Friday, Jul. 03, 1964
Paris in the Fall
WITCHES' SABBATH by Maurice Sachs. 315 pages. Stein & Day. $7.50.
Maurice Sachs enjoys a curious underground notoriety in the French literary world. Although he died young (at 36, in 1943) and wrote little--a number of moderately successful plays and several volumes of middling poetry--he knew most of the Parisian literary lights of the late '20s and early '30s and became, by his own testimony, "an ear into which they dropped their most private avowals." More important, he recorded some of those avowals in his autobiography, which he called his "moral memo" to the world. Published posthumously in France in 1946 and now translated into English for the first time, Witches' Sabbath is a bizarre compound of self-pity, fantasy and braggadocio, relieved by occasional passages of honest self-appraisal and sound literary sense. It constitutes, as one French literary critic put it, an anecdotal "chronique scandaleuse" of Sachs's own place and time.
Sacred Bodies. Born into a family of wealthy Jewish diamond merchants, Sachs adopted the complete works of the Marquis de Sade as "the bible of my early youth." Armed with that perverse testament, he descended on Paris intent on a literary career. It was a time, Sachs recalls, when young men like himself sat on bar stools at Le Boeuf sur le Toit eying the great--Picasso, Cocteau, Milhaud, Satie, Radiguet--like "some Chinese under the Empire viewing the Emperor's sacred Body." Sachs got to know most of the sacred bodies. Cocteau gave him some secretarial work to do, and he repaid his benefactor by painting him as a kind of cultural public-relations man who took the "rediscovered imagery" of "tough, miserable men" like Apollinaire and Max Jacob and "vulgarized the knowledge of it." Andre Malraux, too, "was something of the charlatan," but Gide was the wholly incorruptible artist, a man with a face that "no fattening passion burdened" and with lips "straight as those of someone who has never lied."
Although Sachs never knew Proust, he knew several of his homosexual servants, including one who ran a house of male prostitution originally financed by the novelist. From the servants' recollections, Sachs draws a picture of "an unknown Marcel Proust of the great, terrible depths," whose sadism led him to butcher shops where he watched calves being slaughtered and who once had a rat brought to him so that he could stab it to death with a hatpin. Proust, says Sachs, was "a kind of monster child, whose mind had all the experiences of a man, and whose soul was ten years old."

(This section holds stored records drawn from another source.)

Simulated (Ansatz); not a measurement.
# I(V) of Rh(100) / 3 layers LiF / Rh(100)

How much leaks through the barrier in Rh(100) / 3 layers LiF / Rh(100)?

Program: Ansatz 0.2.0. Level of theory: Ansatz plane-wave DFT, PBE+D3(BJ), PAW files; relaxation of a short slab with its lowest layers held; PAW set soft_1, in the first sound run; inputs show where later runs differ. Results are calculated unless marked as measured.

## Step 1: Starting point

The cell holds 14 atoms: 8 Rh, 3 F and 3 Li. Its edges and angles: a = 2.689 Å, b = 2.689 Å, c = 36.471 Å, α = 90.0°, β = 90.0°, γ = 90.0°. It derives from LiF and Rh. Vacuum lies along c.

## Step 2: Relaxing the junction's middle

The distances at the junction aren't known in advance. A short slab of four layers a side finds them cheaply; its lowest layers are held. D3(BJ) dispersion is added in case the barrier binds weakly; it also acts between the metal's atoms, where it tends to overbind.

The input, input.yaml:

Too Much Dung. The description will do for Sachs himself. At one time or another he was a prominent editor, a leading art dealer, a playwright and producer. But he was also consumed with self-loathing--and with sufficient reason ("I always," he writes, "had a little too much dung on my soul"). He drank prodigiously (he could down a full bottle of whisky before breakfast), swindled his friends indiscriminately, and records with obvious relish how he gulled the daughter of a Presbyterian minister into a marriage of convenience only to desert her two months later for a homosexual alliance with a boy he met in California. A collaborator with the Germans after the fall of France, he became a nightclub manager in Hamburg's notorious St. Pauli district and apparently died in Germany after he was arrested for black-marketeering.
Cocteau, shortly after he met Sachs, made what was perhaps the kindest judgment of him. He was, he said, "a deep-sea fish, luminous but blind."